As always, safety first. Unplug the machine from the wall before doing anything else.
Now that we are safe from the ravages of A/C power, lets remove the power supply assembly from inside of the machine. You'll need to pull the three plugs from the rectifier board and likely will need to remove the protective cage that surrounds it and disconnect it from the cabinet body or head. Once you have it out, lay it down in a clean work area with something protective under it. The kit can rewire an original AS-2518-18 rectifier board, any of the excellent remake boards available from various retailers and original AS-2518-49 rectifier boards. Which do you have? If your game is a KISS, Future Spa or Space Invaders it is likely a -49 board. It looks like this-
For most other early Bally solid state games you will have a AS-2518-18 style rectifier board that looks like this-
As I mentioned earlier, there are also several good remakes available from various retailers that make good, hardy replacements for worn out boards. Most of these boards are going on 40 years old and were not designed to last more than 5. Note the fuse clips in the above photo for F5, a 20 amp fuse. They are discolored and burned from years of too many amps flowing through them. At a minimum, a reused board should have its plugs and fuse clips replaced. Here is an example of a remake -18 board available at www.greatplainselectronics.com -
So what is the difference between them? The -18 and -49 are essentially the same except that the -49 has an extra switched illumination circuit onboard to run special lights for the machine they were used in. KISS had the K-I-S-S that lit up sequentially in the backglass, Future Spa has blinking lights behind a rainbow diffuser in the backglass and Space Invaders has the infinity lights that dance around the outside of the head. Both boards featured undersized bridge rectifiers and components that lasted a surprisingly large amount of time considering the technology of the day. The newer boards are much hardier and will last a good long time. Also, the newer boards can replace either model of old board and do not require heat paste to be applied between the bridge rectifiers and the heat sink mount. Now that all those questions have been answered, lets move on to the installing part!
Let us start by removing all of the old wiring from the board and the transformer. We'll need nice clean tinned surfaces for attaching our new wiring. Original boards will need to be unscrewed from the mounting surface. You will find old heat paste underneath and on the top of the bridge rectifiers. This is easily removed with 91% or higher alcohol available at most drug stores. Once it is all cleaned up, give it a good inspection and perform any planned repairs.
Next, take a look at your transformer and see what voltage it is set for. The transformer can be set to run on different supply currents depending upon location according to the chart found in the schematics of your games manual.
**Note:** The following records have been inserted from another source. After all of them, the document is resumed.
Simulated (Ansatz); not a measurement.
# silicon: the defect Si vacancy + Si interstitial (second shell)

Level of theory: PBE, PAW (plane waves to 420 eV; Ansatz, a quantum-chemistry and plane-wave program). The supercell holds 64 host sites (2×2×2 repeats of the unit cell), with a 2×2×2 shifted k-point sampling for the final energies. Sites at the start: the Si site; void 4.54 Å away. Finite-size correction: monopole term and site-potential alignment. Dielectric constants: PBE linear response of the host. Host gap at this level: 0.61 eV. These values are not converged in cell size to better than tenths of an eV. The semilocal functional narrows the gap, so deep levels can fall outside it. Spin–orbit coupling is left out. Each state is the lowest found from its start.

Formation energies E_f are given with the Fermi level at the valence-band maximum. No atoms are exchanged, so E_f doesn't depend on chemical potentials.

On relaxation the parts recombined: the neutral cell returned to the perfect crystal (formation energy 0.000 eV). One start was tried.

Most games will be set for 115 volts A/C. (115VAC) In the example above you can see that the transformer is set to 115VAC as there are connections between lugs 1 and 3 as well as between lugs 9 and 11. If you need to change whatever the settings are on your transformer I have included a piece of wire in the baggie with the zip strips for this purpose. Now you may want to find and mark all of the numbered wire locations on your rectifier board. I will usually write them on the back as well so I won't need to keep flipping the board back and forth as I work.
Fortunately, the newer boards are well marked on both sides. To begin I find it best to lay the board upside down on its pegs with the plugs towards the transformer. Start with the wire bundle labeled #1. Go down the check off list one wire at a time and solder it into the proper hole. Lead the wire to the center left of the board as shown.
Now do the same with bundle #2. Once they are in place gather them with a zip tie to neaten them up. Once all are in place, flip the board over and add solder to the points on the other side.
Double check that all wires are in the proper place and then go ahead and mount the board back to the plate. The last steps are to attach the wires to the correct lugs on the transformer. Start with one side and complete it before you move onto the next. Hold the bunch of wires in the center of the transformer side and trim them appropriately and then connect them. Be sure to leave a little slack in the wire. You do not want to make it up too tightly.
Once all wires are soldered in place, use the remaining zip ties to neaten each side. Sit back. Admire your work. Now go install it and play some pinball!
Rewiring a board is not a magic fix. This will not repair any previous technical issues your machine may have had. Exercise caution around high voltages and never work on energized equipment. Third Coast Pinball takes no responsibility for damage that may result through the improper use of its products.